Building: Law Building
Room: Breakout 1 - Law Building, Room 024
Date: 2012-07-11 01:30 PM – 03:00 PM
Last modified: 2011-12-17

Abstract


The rise in Smartphone use and the advances in app and internet use on such devices create a viable mode for survey data collection that now needs to be formally investigated. The Smartphone offers a multimode device that can be accessed via voice, text or internet and can make use of synchronous multimedia messaging. As form factors continue to increase in size, these handheld devices may also replace handheld personal data assistants for in-person data collection. Clearly best practices and current research related to online survey development can serve as a basis for such design and implementation. However, differences in processing, form factors and variability among platforms suggest that these best practices must be adapted, expanded and modified for surveys on mobile devices. The first part of this paper presents comprehensive results from one of the first smartphone mode experiments (The Got Healthy Apps Study) conducted within the U.S. In particular, this study randomized iPhone owners who were members of an online computer web-panel to complete the survey about health behaviors and health related app usage via their iPhone (221 completes) or computer (209 completes). We report differences in survey completion times, recency/primacy effects, back button use frequency, open-ended data entry and overall app and smartphone usage across the modes.
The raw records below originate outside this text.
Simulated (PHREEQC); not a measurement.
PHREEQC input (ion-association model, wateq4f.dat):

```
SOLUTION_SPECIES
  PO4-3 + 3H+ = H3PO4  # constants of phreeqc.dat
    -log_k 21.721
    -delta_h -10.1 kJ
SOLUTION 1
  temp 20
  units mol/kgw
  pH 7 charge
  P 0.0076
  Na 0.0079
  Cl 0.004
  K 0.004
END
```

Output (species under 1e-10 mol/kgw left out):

The second part of this paper focuses on one of the defining features of smartphones – the applications (APPS). Currently, health, survey, market and other researchers have begun to deploy smartphone apps as a means of intervention, data collection and marketing. What has lagged behind in the research literature is how smartphone users refer to, describe or recognize the apps they use- either by icon or by name? This feature is important if phone surveys are to be deployed as a mode of inquiry regarding smartphone app use (i.e. how should interviewers refer to these apps- by description or by name?). The second part of this study presents the results from a within-person app recognition experiment that randomized respondents to one of two presentation orders (app icon images followed by app names or vice-versa) and to one of two app lists (each contained eight of the most popular apps from overall, lifestyle and game categories). Using a mixed effects model, we examine differences in app recognition rates by mode across these two random effects. We also provide a brief description of how the iPhone survey was developed and deployed.